The State Income Tax is killing us













You may recall that I took a brief excursion into politics recently to rant about taxes and the State budget. (Read: "Why Can't People in Connecticut Get Ahead?")

The news this past week seemed to support my rant, as the Yankee Institute released an incredibly sour and, frankly, depressing report about Connecticut's economy and what a train wreck the income tax has truly been.

Here's the executive summary of the report, which you can read here:

Supporters hailed the income tax as a powerful mechanism to fix the state’s fiscal condition and -- because it allowed minor cuts in other taxes -- jumpstart the Connecticut economy. But a decade and a half after its passage, it is now clear that the income tax has failed. The income tax has not been an effective fiscal tool:

* when the state entered another recession at the turn of the century, budget deficits returned, as did tax hikes, heavy borrowing, and the complete withdrawal of Connecticut’s “rainy day fund”
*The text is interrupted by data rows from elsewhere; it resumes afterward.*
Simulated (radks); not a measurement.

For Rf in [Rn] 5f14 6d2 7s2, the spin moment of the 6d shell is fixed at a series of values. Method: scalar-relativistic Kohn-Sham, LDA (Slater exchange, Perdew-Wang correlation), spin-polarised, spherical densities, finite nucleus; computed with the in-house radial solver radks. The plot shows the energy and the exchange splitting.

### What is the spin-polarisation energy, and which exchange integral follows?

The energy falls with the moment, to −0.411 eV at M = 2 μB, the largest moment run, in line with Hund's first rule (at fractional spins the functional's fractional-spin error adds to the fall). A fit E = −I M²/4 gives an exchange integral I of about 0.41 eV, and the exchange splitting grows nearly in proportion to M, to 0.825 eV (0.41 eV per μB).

* Connecticut’s state tax burden continued to rise significantly after 1991, and tax hikes as well as entirely new levies were adopted

* revenue from the income tax did not lead to property-tax relief -- between 1991 and 2003, Connecticut property-tax collections rose 19.8 percent

* the “spending cap” enacted to control state expenditures was riddled with loopholes, and has been violated again and again by governors and lawmakers

* contrary to the claims of many income-tax supporters, not one of the nation’s non-income tax states followed Connecticut’s lead Neither has the income tax spurred economic growth:

* Connecticut job growth has been nonexistent since 1991 -- the Federal Deposit Insurance Corporation reports that since the early 1990s, “no other state … has had such stagnation in employment”

* personal-income growth slowed significantly in the Nutmeg State in the post-1991 era

* median household income in Connecticut has fallen, in inflation-adjusted terms, since 1991 -- nationally, median household income has grown

* Connecticut lost over 240,000 native-born citizens between 1990 and 2002, and in the 1990s, no state lost a greater percentage of its 18-to-34-year-olds


It’s time to admit that Connecticut’s income tax was a major policy blunder. The state should consider shifting to a sales tax on all retail transactions (with a generous rebate program for low-income households). Doing so would likely produce a more reliable revenue stream, as well as eliminate the income tax’s strong disincentives to work and invest.


You may not agree with the Yankee Institute's proposed remedy, but I still find it astonishing that Connecticut residents give so little attention to this problem.

What does it say about our State that during the decade of the 90's, no State lost a greater percentage of its 18-to-34-year olds?

Grassroots pressure kept Connecticut from passing an income tax for so many years - it may be time for a new campaign to roll it back.